Gender: Female Religion:Mormon Race or Ethnicity: White Sexual orientation: Straight Occupation: Actor, Talk Show Host Party Affiliation: Republican [2]
Nationality: United States Executive summary:Foreign Correspondent
Laraine Day was a major movie star of the 1940s and '50s. Raised in Utah as part of a prominent Mormon family, she came to Hollywood as a young woman, and made her film debut with an uncredited role in Stella Dallas. Before she was famous she also played the birth-mother of Tarzan and Jane's adopted son "Boy" in Tarzan Finds a Son. Her break came in 1939, with the wildly popular "Dr Kildare" sequels. Day played Kildare's nurse -- and love interest -- in the third through ninth Kildare movies, until her character married the doctor in Dr. Kildare's Wedding Day. As Mrs Kildare, she was written out of the next, and last, Kildare feature.
In 1942, she starred with Ayres again in the underrated axe murder melodrama Fingers at the Window. Over subsequent decades, her memorable films included the flashback-within-flashback-within-flashback drama The Locket, the gangster comedy Mr Lucky, and the campy paranoia piece I Married A Communist. She was among the all-star passengers in the overwrought airliner-in-peril drama The High and the Mighty, and in Hitchcock's Foreign Correspondent it was Day who encouraged Joel McCrea to give his stirring report of the air raid at the film's climax -- Hitchcock's thinly-veiled plea for America to enter World War II.

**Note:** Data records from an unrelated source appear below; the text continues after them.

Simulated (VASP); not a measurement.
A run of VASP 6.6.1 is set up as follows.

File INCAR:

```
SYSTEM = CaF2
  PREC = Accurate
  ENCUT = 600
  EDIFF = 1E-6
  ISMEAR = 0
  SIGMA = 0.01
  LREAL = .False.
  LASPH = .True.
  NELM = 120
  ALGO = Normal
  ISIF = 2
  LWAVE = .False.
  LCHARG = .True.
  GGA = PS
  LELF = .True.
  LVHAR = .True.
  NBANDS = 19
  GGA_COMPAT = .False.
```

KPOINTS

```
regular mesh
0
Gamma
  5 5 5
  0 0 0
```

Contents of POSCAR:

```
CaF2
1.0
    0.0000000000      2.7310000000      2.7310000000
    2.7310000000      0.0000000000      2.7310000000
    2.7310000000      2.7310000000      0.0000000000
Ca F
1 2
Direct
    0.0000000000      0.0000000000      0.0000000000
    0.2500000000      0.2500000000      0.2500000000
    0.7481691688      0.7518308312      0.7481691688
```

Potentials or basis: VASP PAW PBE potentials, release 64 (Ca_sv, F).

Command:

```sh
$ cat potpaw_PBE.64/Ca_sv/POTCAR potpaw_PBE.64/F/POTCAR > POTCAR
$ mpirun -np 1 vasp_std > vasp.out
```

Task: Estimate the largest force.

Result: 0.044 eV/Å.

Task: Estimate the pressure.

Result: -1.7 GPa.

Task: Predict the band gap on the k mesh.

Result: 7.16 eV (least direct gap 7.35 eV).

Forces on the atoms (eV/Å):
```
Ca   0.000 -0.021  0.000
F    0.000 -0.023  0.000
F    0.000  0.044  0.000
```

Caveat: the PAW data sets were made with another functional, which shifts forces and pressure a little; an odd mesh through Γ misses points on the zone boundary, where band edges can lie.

When television became a viable income source, Day found the small screen more inviting and less time-consuming than making movies, and she became primarily a TV actress. She had a 15-minute series of uplifting vignettes called Daydreaming with Laraine, and another 15-minute daily celebrity chat show called The Laraine Day Show. Married to New York Giants manager Leo Durocher, Day became one of TV's first female sports reporters when she hosted Day with the Giants, an early 1950s baseball talk show with Giants' players that aired on New York City's Channel 11.
Her last film was a low-budget thriller, The Third Voice, in 1960, but she continued taking occasional guest roles on TV series -- Love Boat, Fantasy Island, Murder, She Wrote, etc. -- through the mid-1980s.
Day also played a small part in the early success of science fiction master Ray Bradbury. They met when he was in his early 20s, and she was between films, donating her time to establishing a playhouse in Los Angeles for Mormon actors. Bradbury, though not Mormon, wangled a small role in a short play scripted by Day -- and ended up rewriting it, and authoring a few other works for the theater.